She’s talking about a two-minute video, “Be a Trailsetter,” that is part of a campaign to brand and promote Virginia’s Blue Ridge (VBR) as America’s East Coast Mountain Biking Capital. The effort highlights the designation of VBR as a Silver-Level Ride Center by the International Mountain Bicycling Association.

One of only 15 Silver-Level Ride Centers in the world, and the only one in the eastern United States, VBR has more than 300 miles of bike trails ranging from easy meanders along the Roanoke River to challenging backcountry trails through the George Washington and Jefferson national forests.

The million-dollar promotional campaign is funded through lodging taxes. The effort is aimed at drawing more visitors to the region, generating more taxes and increasing tourism’s impact on the area economy, pegged at $850 million in 2017. The campaign’s  focus is not on one, or even a few, big attractions, but on the region as a destination for adventure and entertainment.

“We see this as a way to take us to the next product-development level,” Fox says. “When people come here once, you want to give them ample reason to come back.”

That trend is already happening. Explore Park, for example, has camping options from tent sites to air-conditioned yurts and super-size tents with queen-size beds. A zip line and ropes course should open this summer; a brewpub is scheduled for next year.

What’s really new about this campaign is an emphasis on involving locals in spreading the word. “It’s kind of an external campaign with an internal touch to it,” Fox says.

VBR is reaching out to economic development offices, businesses and colleges, “asking them to use these resources as a way to recruit talent, as a way to showcase the region, as a way to bring in prospective students, as a way to look at bringing in new business,” Fox says.

Anyone who wants to share the video or use it in promotions can find it and three shorter versions, plus other tools tied to the campaign, at the Be a Trailsetter website.

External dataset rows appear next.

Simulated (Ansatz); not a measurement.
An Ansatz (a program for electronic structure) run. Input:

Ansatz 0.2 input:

In addition to bike trails, the website highlights trails built around history, arts, local food, family fun, romance, and beer, wine and spirits. The video concentrates on bikes, but also works in the Taubman Museum of Art, the Virginia Museum of Transportation, the Roanoke Ballet, the Roanoke Symphony, the Roanoke Pinball Museum, craft beer, cocktails and guitars.

“Not everybody is necessarily interested in the outdoors,” Fox says. “And, you know, it does rain.”